• Emilio Sakraya © Marius Knieling
    the Limits


Luna Wedler © Samy van Bruklen

Actually, the fact that Luna Wedler has become one of the most sought-after actresses in the German-speaking world within just seven years is only due to coincidence. “To this day, I don‘t really know why I went to my first audition when I was 14 years old,” says the Zurich-based actress laughing during our video call. “Something obviously drew me there. It’s as if there was a dormant passion that I was then able to discover – just as it had discovered me.”

The prompt outcome of this first audition was a role in the film AMATEUR TEENS by Niklaus Hilber. And with it, the beginning of an odd addiction, as Wedler herself puts it: “At that time, the rehearsals and coaching went on for a week, and the acting teacher did exercises with us that completely wore me out at first. I didn‘t know what was happening to me at all; it was like a wave passing through me. The adrenaline when you immerse yourself an­other person‘s emotional world, that‘s what excites me about the acting profession even to this day.” The young actress quickly turned into a border crosser. Not long after her debut, she took on the lead role in Lisa Bühlmann‘s very special coming-of-age film BLUE MY MIND – parallel to studying at the European Film Actor School in her home city –, was awarded the Swiss Film Prize, and from then on, she was filming less in her home country than in neighbouring Germany. It was the next logical step, Wedler believes, not only because the domestic market is simply much smaller but also because she herself is half German.

Aron Lehmann gave her the title role in his acclaimed comedy THE MOST BEAUTIFUL GIRL IN THE WORLD, for which she won the New Faces Award and the Günther Rohrbach Film Prize, among others. More major appearances followed in the bestseller film adaptations CLOSE TO THE HORIZON and AUERHAUS, the lead role in the Netflix series BIOHACKERS, which has enjoyed two seasons so far, and finally a nomination for the German Film Award for the globally acclaimed drama JE SUIS KARL by Christian Schwochow.

Wedler is well aware that so much success in such a short time could lead to getting carried away: “It happens very quickly, and I see it happen to colleagues all the time. Suddenly being successful and famous is not something you choose, even if it is a form of recognition and confirmation. But for me, it‘s all about my passion for the job and interest in the characters, not about the trappings.” Friends and family who have nothing to do with the industry are a great help, she adds. “And still living in Zurich. That‘s my hideaway that I can always come back to, where I‘m just Luna.”
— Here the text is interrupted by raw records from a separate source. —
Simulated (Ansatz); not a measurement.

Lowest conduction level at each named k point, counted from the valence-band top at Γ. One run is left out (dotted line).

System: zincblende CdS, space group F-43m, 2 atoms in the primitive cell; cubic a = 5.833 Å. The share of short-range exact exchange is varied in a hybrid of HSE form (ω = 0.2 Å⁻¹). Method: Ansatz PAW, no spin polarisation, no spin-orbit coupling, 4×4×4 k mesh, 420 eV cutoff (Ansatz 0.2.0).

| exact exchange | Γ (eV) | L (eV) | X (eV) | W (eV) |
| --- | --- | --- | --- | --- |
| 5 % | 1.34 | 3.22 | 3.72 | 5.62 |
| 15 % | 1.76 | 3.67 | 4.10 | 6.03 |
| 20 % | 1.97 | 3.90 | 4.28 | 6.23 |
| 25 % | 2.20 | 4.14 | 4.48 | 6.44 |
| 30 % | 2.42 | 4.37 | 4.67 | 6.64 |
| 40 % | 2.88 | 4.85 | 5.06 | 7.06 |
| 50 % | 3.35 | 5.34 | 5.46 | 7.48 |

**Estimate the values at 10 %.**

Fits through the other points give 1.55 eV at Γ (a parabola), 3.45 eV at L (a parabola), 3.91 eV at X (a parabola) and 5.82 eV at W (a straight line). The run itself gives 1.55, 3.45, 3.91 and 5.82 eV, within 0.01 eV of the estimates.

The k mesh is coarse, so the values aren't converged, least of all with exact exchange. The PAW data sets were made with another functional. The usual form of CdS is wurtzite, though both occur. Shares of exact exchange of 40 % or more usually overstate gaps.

Coming home to work now and then, and shooting in Swiss German again is also a great pleasure, whether for SOUL OF A BEAST, which celebrated its world premiere in Locarno in 2021 and won numerous Swiss film awards, or for a new project that will be made this year. Otherwise, Wedler is also turning her attention more to other language regions.

“I really hope to be able to film something inEngland soon,” says the actress, who turns 23 in October and is already receiving language coaching for English. “I just really like British cinema. That black humour and sarcasm is totally my thing.” And she has already gained her first international experience: when she was honoured as a European Shooting Star at the Berlinale in 2018, for example, she met Hungarian director ldikó Enyedi, who gave her a role in THE STORY OF MY WIFE. But there is no reason to fear she will turn away from German-language productions. In autumn 2022, the Berlinale entry THE PASSPORT FORGER, which has been sold to countless countries, will finally be released in cinemas here. Meanwhile, Lehmann‘s upcoming novel adaptation WHAT CAN WE SEE FROM HERE and BACHMANN & FRISCH, Margarethe von Trotta‘s eagerly awaited new project, have already been completed.

While Wedler views national borders as unimportant in her work, she keeps her own limits firmly in mind. Only to leave them behind, “I just love to go beyond my limits in my roles,” she concludes. “It‘s amazing what you can get from yourself; things that you didn‘t know you had in you. And I don‘t mean great outbursts of emotion or anger. On the contrary! After all, one of the hardest things in acting is doing nothing.” She is not afraid of taking on too much, anyway: “I am only concerned that I might repeat myself.” But that doesn‘t seem to be the case at present.